Partitioned Data Manipulation Language

Partitioned Data Manipulation Language (partitioned DML) is designed for the following types of bulk updates and deletes:

  • Periodic cleanup and garbage collection. Examples are deleting old rows or setting columns to NULL.
  • Backfilling new columns with default values. An example is using an UPDATE statement to set a new column's value to False where it is currently NULL.

Partitioned DML isn't suitable for small-scale transaction processing. If you want to run a statement on a few rows, use transactional DMLs with identifiable primary keys. For more information, see Using DML.

If you need to commit a large number of blind writes, but don't require an atomic transaction, you can bulk modify your Spanner tables using batch write. For more information, see Modify data using batch writes.

You can get insights on active partitioned DML queries and their progress from statistics tables in your Spanner database. For more information, see Active partitioned DMLs statistics.

DML and partitioned DML

Spanner supports two execution modes for DML statements:

  • DML, which is suitable for transaction processing. For more information, see Using DML.
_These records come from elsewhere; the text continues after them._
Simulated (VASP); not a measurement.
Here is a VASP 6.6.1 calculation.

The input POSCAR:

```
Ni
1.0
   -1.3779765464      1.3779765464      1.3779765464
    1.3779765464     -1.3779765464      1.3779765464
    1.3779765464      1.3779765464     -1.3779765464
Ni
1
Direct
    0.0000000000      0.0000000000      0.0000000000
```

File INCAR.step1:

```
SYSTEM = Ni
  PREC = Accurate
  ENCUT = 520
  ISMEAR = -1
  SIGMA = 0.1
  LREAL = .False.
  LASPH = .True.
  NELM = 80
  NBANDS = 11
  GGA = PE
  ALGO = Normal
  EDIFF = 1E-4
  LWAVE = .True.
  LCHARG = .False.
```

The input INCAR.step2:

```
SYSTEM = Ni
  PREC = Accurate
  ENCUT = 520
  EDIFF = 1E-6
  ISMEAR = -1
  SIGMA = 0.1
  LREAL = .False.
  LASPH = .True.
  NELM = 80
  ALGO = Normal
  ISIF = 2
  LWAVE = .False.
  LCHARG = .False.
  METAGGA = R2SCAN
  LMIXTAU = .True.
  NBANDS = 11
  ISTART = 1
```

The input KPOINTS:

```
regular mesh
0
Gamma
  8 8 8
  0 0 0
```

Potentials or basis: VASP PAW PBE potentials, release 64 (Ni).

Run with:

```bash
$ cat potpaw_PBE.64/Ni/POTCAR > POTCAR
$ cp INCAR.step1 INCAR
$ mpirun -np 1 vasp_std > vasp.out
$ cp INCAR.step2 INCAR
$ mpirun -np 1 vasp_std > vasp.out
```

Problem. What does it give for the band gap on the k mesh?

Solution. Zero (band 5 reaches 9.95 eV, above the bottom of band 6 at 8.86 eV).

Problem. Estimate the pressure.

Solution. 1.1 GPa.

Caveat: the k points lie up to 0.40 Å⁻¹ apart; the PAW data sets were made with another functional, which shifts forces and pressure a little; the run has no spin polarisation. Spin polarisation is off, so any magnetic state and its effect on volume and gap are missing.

  • Partitioned DML, which enables large-scale, database-wide operations with minimal impact on concurrent transaction processing by partitioning the key space and running the statement over partitions in separate, smaller-scoped transactions. For more information, see Using partitioned DML.

The following table highlights some of the differences between the two execution modes.

DML Partitioned DML
Rows that don't match the WHERE clause might be locked. Only rows that match the WHERE clause are locked.
Transaction size limits apply. Spanner handles the transaction limits and per-transaction concurrency limits.
Statements don't need to be idempotent. A DML statement must be idempotent to ensure consistent results.
A transaction can include multiple DML and SQL statements. A partitioned transaction can include only one DML statement.
There are no restrictions on complexity of statements. Statements must be fully partitionable.
You create read-write transactions in your client code. Spanner creates the transactions.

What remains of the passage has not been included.